And, to be honest, unsurprising for a number of years.
Still makes me very sad. I can't say she was ever amongst my very favourite politicians, but when she addressed Streatham Labour Party annual dinner in 1995 she was fabulous. Combative but charming, entertaining and interesting.
Being Northern Ireland Secretary from 1997 means that she will always have her place in history. I suspect that in the coming months there will be acres of print journalism about how Blair marginalised her, took over, etc etc. But the nature of that process is that we don't know the details of how it all happened, and probably won't for decades, because it involved a lot of dogmatic mem having to lose face. But it happened. It's still far from a perfect situation, but it is far better than it was a dozen years ago. In my view, everyone who contributed to that Labour and Conservative, Sinn Fein and Ulster Unionist (and IMO, overwhelmingly SDLP) should get credit. I think that if in life you can say you have made a significant contribution towards Peace you can look yourself in the mirror. I guess most people of any integrity tend to dwell on the fact that they could have done more.
In the late Nineties, Mo was extraordinarily popular with the public. Some of this was undoubtedly due to a recognition of how she was performing a pressurised job after a very serious illness. There's a streak of abstract sentimentality there, but I think also that many people know that illness can cause one to lose focus and drive; many people choose instead to look at the flowers. So there is an element of "I wouldn't couldn't do that" informing the admiration.
Additionally, and this is easy to forget just a few years on, Mo Mowlam, along with some others, was a real breath of fresh air blowing through Government. For me, I had grown up with Cabinet Ministers being, almost by definition, stuffy and unapproachable. I thought then that it was a difference between parties and social background. Perhpas I'm more ready to acknowledge the institutionalising effect of being a Minister for so many years; certainly, it's extraordinary when you see ex-Ministers liberated and able to mature into rounded human beings, regardless of Party. But, nevertheless, I did enjoy Mo's novel 'fuck you' attitude.
The more perceptive amongst you may have noticed that I never got round to acknowledging Robin Cook's death. I actually found out via WAP, in the interval of a concert, when the main purpoose had been to check the cricket score at stumps, and I had stupidly clicked on "News". That was a shock to read of a sudden unexpected death. I didn't blog it largely because I was expecting Mo's to follow swiftly afterwards.
I never met Robin Cook, but during the Nineties a couple of friends worked at his researcher.
Robin always loomed large in my political consciousness. He was Neil Kinnock's campaign manager for party leader in 1983; not long after I joined the Labour Party. Perhaps his finest hour came over the Scott Report into the Supergun, where he just tore the Tory Government apart (ably assisted by a fine researcher, Ambrose).
The Observer headline on 4 May 1997 was "An Ethical Foreign Policy". The big question is "What went wrong?" Cynically, I say, no Foreign Secretary ever rules the Foreign Office. They are absolutely at the behest of officials, in a way that does not happen in the Home Civil Service.

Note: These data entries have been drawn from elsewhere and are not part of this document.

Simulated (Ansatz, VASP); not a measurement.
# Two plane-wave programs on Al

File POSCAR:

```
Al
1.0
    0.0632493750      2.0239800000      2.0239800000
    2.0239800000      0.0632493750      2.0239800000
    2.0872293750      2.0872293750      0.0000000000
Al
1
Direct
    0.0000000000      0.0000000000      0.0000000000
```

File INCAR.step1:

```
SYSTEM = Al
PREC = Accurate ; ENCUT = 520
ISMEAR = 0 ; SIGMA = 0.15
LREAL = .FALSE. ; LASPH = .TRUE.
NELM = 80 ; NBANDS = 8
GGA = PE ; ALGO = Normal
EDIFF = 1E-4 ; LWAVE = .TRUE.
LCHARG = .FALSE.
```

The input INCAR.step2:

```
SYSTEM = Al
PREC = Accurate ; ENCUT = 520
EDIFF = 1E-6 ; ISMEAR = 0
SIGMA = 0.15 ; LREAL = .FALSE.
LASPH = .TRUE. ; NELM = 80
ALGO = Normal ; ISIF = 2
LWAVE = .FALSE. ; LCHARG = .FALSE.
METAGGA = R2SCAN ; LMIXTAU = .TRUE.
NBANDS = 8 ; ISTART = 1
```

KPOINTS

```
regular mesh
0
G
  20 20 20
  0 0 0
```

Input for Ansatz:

Robin Cook strove to change the working patterns of the House of Commons. Perhaps, in time, this will prove to change attitudes, too. In resigning from the Cabinet over the Iraq war he spoke eloquently for millions; he proved to be prophetic.
Mo distanced herself from the political scene of late, perhaps partly because of illness. Robin was an active backbencher right up to the end of the Parliamentary session. I shall miss them both, although inevitably, they will both slip into political history, where a week is a very long time.
But for me, their deaths, coming so close together signal an end of an era. They were both in that 1997 Cabinet, a Government that promised so much, achieved quite a lot, and could have achieved so much more. But Robin Cook and Mo Mowlam are the sort of people I want running the country, not the unprincipled Tories of the past or the future. Both of them had their principles but they also both understood that politics is the art of the possible, and if you dance around too much on your principles, you achieve nothing.
British Politics has suffered two sad premature losses this month. I hope that, somewhere, there are people who may have been inspired by one or other or both of them.